Through such integrators, passengers can request rides and receive services from any one of the
integrated platforms. This novel business model has great potential to alleviate the inefficiency
of market fragmentation caused by demand split across multiple platforms. Although a growing
body of literature has examined the ride-sourcing market with a single monopolist platform,
much less is known about the competition and integration of multiple platforms and their
impacts on the individual platforms’ operating strategies, as well as the resulting system
efficiency.
Competition in ride-sourcing markets is a double-edged sword. On the one hand, competition
in the ride-sourcing markets prevents a monopolist platform from greedily maximizing its own
profit by distorting its operating strategies from socially efficient levels. On the other hand,
competition between platforms leads to market fragmentation, thereby increasing matching
frictions, because the matching technologies used for drivers and passengers in ride-sourcing
markets generally exhibit increasing returns to scale, or matching is more efficient in a thicker
two-sided market with more passengers and drivers involved in one platform.

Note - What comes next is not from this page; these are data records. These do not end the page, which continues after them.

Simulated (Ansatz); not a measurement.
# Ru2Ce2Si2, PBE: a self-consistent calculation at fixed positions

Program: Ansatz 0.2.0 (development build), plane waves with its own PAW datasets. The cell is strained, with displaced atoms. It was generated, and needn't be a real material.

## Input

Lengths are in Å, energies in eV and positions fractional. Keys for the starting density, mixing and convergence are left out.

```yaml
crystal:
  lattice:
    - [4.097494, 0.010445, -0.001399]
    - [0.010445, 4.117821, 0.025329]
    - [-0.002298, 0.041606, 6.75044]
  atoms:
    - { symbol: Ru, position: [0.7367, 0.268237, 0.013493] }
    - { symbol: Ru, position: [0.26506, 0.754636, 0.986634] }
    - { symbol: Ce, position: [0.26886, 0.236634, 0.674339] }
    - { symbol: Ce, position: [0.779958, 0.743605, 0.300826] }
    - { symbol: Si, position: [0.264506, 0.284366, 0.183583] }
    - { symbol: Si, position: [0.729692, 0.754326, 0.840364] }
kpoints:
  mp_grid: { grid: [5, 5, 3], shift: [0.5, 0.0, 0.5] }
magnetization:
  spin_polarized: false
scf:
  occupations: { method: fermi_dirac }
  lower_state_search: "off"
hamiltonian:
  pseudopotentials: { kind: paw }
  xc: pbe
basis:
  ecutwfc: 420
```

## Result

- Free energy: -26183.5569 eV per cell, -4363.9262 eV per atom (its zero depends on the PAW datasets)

A third-party integrator can harness this double-edged sword by maintaining competition
between platforms while reducing market fragmentation and matching frictions. In this thesis,
we are particularly interested in understanding the implications of platform integration on
market equilibrium. Platform integration can generally be expected to improve system
efficiency because it increases market thickness. However, the competing ride-sourcing
platforms may choose whether or not to join the integrated platform and may adjust their
operating strategies correspondingly, which may, in turn, affect the market equilibrium and the
resulting improvement in market efficiency. Our analyses offer valuable managerial insights
into on-demand ride-sourcing services with an emerging third-party integrator.